How’s it going? Life is slowly getting back to normal here in Slovenia—finally! I was recently able to take some time off and rest so now I’m back refreshed and enthusiastic about work again. We have a lot of catching up to do on web typography related stuff so let’s dive right in!
👨💻 I just finished writing the first draft for my new course UX Buddy. The next stage is editing and proofreading to iron out all the details. After that, I’ll finally put it online somehow—I’m not yet sure of the actual implementation. Still hoping for an early-stage release in September.
Fonts for complex data
Have you ever had to design a dashboard or a chart? Or maybe even a dashboard of charts? I was presented with challenges like this in the past and always felt frustrated because of a lack of resources or knowledge when it came to fonts. My work sometimes looked strange, but I never knew exactly why. In this article, Jonathan Hoefler gives solid and sound advice on how to use fonts for showing complex data. It’s a must-read!
Font of the month
Scunthorpe is a small town in England that I used to pass on my train travels to Edinburgh. Nothing about it stands out. But now there’s a font named after it. And it’s a really interesting font because it automatically censors some of the nasty words in the English language. The authors of the font used ligatures to do it—that’s genius! I love the presentation on the website as well!
Micro-Typography: How To Space And Kern Punctuation Marks And Other Symbols
We already know that there are different sizes of space in typography, but here’s a really cool article that will teach you how and when to use which one.
How typefaces influence you
There’s existing research that suggests that typefaces can have a significant impact on our perception. Here’s (another) article looking at typefaces used in politics.
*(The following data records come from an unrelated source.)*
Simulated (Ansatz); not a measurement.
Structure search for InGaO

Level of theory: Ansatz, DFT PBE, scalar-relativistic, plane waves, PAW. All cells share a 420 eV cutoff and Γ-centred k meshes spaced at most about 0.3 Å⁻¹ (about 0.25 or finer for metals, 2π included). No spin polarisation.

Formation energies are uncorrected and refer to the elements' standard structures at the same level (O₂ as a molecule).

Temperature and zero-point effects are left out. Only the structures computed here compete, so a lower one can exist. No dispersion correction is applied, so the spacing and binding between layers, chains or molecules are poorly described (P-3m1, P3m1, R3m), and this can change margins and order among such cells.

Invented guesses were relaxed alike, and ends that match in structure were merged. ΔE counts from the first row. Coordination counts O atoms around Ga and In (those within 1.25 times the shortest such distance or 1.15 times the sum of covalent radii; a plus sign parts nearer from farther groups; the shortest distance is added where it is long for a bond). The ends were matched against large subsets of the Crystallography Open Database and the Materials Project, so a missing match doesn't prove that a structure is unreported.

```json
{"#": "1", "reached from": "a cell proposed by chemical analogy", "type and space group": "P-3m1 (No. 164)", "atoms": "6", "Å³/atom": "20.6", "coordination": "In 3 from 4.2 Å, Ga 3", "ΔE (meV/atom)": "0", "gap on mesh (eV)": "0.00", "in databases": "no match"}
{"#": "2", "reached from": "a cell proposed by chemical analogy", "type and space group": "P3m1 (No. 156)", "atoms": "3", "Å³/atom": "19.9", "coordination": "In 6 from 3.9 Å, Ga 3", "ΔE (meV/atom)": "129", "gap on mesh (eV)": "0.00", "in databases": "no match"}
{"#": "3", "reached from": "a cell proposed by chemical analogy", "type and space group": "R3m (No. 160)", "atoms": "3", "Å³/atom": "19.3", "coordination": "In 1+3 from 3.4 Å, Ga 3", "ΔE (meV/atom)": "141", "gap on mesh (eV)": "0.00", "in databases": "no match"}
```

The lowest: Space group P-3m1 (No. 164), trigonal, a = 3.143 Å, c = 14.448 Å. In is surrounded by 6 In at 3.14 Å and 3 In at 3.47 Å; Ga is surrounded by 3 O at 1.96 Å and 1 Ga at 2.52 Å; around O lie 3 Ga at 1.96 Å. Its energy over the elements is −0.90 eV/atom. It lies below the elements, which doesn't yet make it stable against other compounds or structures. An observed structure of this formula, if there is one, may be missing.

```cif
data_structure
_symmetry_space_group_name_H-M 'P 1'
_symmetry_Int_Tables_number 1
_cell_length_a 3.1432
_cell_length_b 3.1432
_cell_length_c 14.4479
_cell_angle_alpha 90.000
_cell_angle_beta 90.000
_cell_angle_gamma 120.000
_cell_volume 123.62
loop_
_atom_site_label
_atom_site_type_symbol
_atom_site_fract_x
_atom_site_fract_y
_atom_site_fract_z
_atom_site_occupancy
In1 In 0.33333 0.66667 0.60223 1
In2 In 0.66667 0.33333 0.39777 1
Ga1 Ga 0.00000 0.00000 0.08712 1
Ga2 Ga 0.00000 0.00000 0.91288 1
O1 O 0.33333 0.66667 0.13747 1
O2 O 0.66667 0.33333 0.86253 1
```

We covered the basics of combining typefaces in the Better Web Type course. Jonathan Hoefler takes a look at five more ways of finding cool and original combinations.
The fonts in popular things identified Vol. 1
Have you ever watched a series on Netflix and wondered what font they used for the logo or the credits? I know I have, it happens to me all the time. Apparently, this happens to Jeremiah Shoaf from Typewofl too as he just started a new series of blog posts about it.